The first 15 days of the trial, which has been taking place in Silivri, an outlying-suburb of İstanbul, was involved with the reading of the nearly 2,500-page long indictment upon a request made by some of the lawyers of the defendants. Now, the process of cross-examining the defendants has started.
This week was assumed to be critical, since retired Gen. Veli Küçük, accused of being one of the masterminds behind Ergenekon as well as for being responsible for decades-long extrajudicial killings that have taken place in the mainly Kurdish-dominated Southeast, was cross-examined.
Küçük is also accused of founding the secret gendarmerie unit JİTEM, which has been blamed for many extrajudicial killings in Turkey.
His name is also familiar to the public due to the links drawn in a parliamentary report to the Susurluk affair. A fatal car accident which took place in Susurluk on Nov. 3, 1996, when a truck collided with a car, revealed ties between the state and the mafia for the first time in Turkish history.

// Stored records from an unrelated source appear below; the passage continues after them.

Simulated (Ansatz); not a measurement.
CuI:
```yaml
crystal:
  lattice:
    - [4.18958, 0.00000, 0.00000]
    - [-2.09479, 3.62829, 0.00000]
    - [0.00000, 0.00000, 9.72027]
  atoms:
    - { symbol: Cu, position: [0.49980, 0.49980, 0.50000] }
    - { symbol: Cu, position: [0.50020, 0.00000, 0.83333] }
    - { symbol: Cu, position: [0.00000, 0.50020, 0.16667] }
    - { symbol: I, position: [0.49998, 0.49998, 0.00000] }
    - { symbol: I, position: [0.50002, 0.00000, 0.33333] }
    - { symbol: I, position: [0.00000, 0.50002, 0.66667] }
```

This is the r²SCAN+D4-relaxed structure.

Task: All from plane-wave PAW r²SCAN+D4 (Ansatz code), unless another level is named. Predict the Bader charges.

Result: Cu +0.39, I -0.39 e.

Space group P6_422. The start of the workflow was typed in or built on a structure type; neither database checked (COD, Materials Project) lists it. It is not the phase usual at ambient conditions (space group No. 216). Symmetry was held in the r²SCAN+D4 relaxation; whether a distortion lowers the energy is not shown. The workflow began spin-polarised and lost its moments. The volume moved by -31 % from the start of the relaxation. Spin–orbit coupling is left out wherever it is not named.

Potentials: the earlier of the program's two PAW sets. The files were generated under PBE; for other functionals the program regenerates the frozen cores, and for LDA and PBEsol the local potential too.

Küçük, who at the time refused a demand from Parliament to explain his knowledge of the incident, was promoted instead to the rank of general by the Turkish Armed Forces (TSK) around the same time.
The public reaction of several former senior commanders to a verdict by a civilian court on the Susurluk affair in May 2002, over five years after the traffic accident, can explain how Küçük managed until recently to get away with all of the accusations leveled against him by civilian courts as well as well as by Parliament.
Seven top former generals publicly described Korkut Eken soon after he was put in jail for his involvement in the Susurluk affair as a "hero" who "did his job perfectly and was never disobedient."
Eken, a former official in the National Intelligence Organization (MİT) and a former officer of the Special Operations Department of the TSK, was among those who were sentenced to various prison terms for "leading a criminal gang" in the Susurluk trial.
However, as a sign of political determination in going after gangs, as well as a sign of the Turkish military's greater willingness to help civilian courts prosecute criminals, Küçük was caught and held in custody early this year, 12 years after the Susurluk scandal, on charges that focused on the alleged major role that he played within Ergenekon.
It was not surprising that during the hearings earlier this week, Küçük denied all allegations that had been leveled against him. But time will tell if the prosecutors will be able to prove the charges against Küçük, as well as those of the other defendants.
However, in a development on Tuesday this week, the Supreme Court of Appeals overruled a local court's decision over a 2006 shooting that killed a senior Council of State judge and demanded that links between the shooting and Ergenekon be investigated. This has the potential to open a new phase in the Ergenekon trial. This is in the sense that the Silivri court may now be able to start proving illegal activity by those using the state for dirty operations while intimidating citizens.
The Council of State attack was, at the time, portrayed as if it had been carried out with religious motives. But some parts of the Ergenekon indictment have revealed that some things, such as the bombing of the staunchly secular Cumhuriyet daily's offices as well as the Council of State attacks, might have been the work of the Ergenekon network to engage in illegal acts to weaken the current Islamic-rooted Justice and Development Party (AK Party).
Another promising event this week has been the Silopi prosecutor's decision to launch a probe into executions allegedly carried out by JİTEM.
The prosecutor launched the probe after a criminal complaint had been filed by the Şırnak Bar Association following recent statements by Tuncay Güney, who has alleged that a number of people were executed by JİTEM in the 1990s and that the bodies had been burned with acid and buried in wells located near facilities owned by the state-owned Turkish Pipeline Corporation (BOTAŞ) in Silopi. The prosecutor's office has authorized investigators to locate and open these wells.
The two events have raised hopes once again that justice may be done in purging illegal elements from within the state, even if it comes late.